What's ElasticSearch?
The first thing to understand about ElasticSearch is: what exactly is ElasticSearch?
ES is a document oriented database. This means that it's all about storing and retrieving documents. In ES all documents are represented in JSON format. It is built on Lucene a information retrieval software that has more than 15 years of experience on full text indexing and searching.
If you have ever used MongoDB probably you'll be familiarised with a JSON storage service. But what makes ES really special is it's information retrieval nature. This combination of storage and querying/aggregation services makes ES really special and distant from the "document storage only" tools.
Given it's nature another important thing to know is when to use ElasticSearch. It won't be a good idea to switching your SQL databases for ES. They have different purposes and each one has it's benefits and drawbacks. Some of the use cases where ES excels are:
- Searching for pure text (textual search)
- Searching text and structured data (product search by name + properties)
- Data aggregation
- Geo Search
- JSON document storage
Basic Concepts
Let's take a look at the main concepts of ElasticSearch:
- Cluster: A set of Nodes (servers) that holds all the data.
- Node: A singel server that holds some data and participate on the cluster's indexing and querying.
- Index: Forget SQL Indexes. Each ES Index is a set of Documents.
- Shards: A subset of Documents of an Index. An Index can be divided in many shards.
- Type: A definition of the schema of a Document inside of an Index (a Index can have more than one type assigned).
- Document: A JSON object with some data. It's the basic information unit in ES.
For more details about the basic concepts of Elastic Search take a look in this part of the documentation.
Good and Bad of ElasticSearch
First of all I'd like to talk about some of the reasons to consider using ES on your system.
The first thing is speed. ES is has very good performance. As I said before it's built on top of Lucene and the capability of spanning queries in parallel inside a cluster performs very well (more on that parallels in a latter post).
Other nice thing about ElasticSearch is that for it's queries the result can be ordered by Relevance. By default ES uses the TF/IDF similarity algorithm to calculate the relevance. If you don't know what is relevance take a look at this page in the ES documentation.
Last but not least, ES can be very useful to generate aggregate statistics and have very versatile Search API that can meet you requirements with little effort.
But there are some bad things too. There is no silver bullet! ElasticSearch is very powerful in searching and aggregating data, but if you have an environment of extremely writing operations, maybe ES won't be your best option (but you can at least give it a try, it doesn't do that bad).
Also, it doesn't have any kind of transactional operations. But as long as you don't rely on it as your primary data storage you should be fine.
Indexing and Searching
Rest API
ElasticSearch uses a Rest API for searching and storing documents. Below there is an example of a indexing (storing) a document:
$ curl -XPUT 'http://localhost:9200/blog/post/1' -d '{
"author": "lucas",
"tags": ["java", "web"],
"title": "A Fancy Title",
"context": "A nice post content..."
}'
The http://localhost:9200/
is the address of our ES node. Here we are creating a blog post in the index blog
with a type post
and an id = 1
. Note that it's possible to use a POST
instead of a PUT
to automatically generate the document id. The document itself is a ordinary Json document.

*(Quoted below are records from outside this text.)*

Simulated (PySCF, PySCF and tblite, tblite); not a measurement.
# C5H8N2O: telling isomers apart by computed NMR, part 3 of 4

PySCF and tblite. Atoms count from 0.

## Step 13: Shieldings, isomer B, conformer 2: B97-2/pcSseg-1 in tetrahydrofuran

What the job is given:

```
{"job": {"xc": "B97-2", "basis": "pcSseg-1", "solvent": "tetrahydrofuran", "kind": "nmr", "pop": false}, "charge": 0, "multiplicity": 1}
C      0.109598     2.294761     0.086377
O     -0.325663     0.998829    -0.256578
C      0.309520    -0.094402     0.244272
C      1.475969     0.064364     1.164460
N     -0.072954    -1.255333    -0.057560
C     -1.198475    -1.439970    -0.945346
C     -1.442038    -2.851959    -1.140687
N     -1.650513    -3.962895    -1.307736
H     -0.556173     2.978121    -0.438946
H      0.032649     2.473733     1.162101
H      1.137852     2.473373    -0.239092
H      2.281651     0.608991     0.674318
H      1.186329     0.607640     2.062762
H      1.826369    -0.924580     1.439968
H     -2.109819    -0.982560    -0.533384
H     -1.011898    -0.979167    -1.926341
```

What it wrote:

Now let's take a look at the request to retrieve a document:
$ curl -XGET 'http://localhost:9200/blog/post/_search' -d '{
"query" : {
"term" : { "author" : "lucas" }
}
}'
It's very straightforward to understand what is being queried. A query can be send either by a GET
or a POST
. The blog
defines which indexes we are querying and the post
is the document type (it's an optional parameter). The _search
are telling the action that we want to execute. The body of the query will determine the type of query and the parameters. In this case we are looking for any documents that the value of field author
has the term lucas
.
The Document API and the Search API have a lot of details and possibilities, this are just the basics. Take a look in the ES documentation to learn more about these two.
Before diving into details about indexing a document. Let's discuss about how ES executes the query.
(image taken from the slides of the presentation An ElasticSearch Crash Course, by Andrew Cholakian)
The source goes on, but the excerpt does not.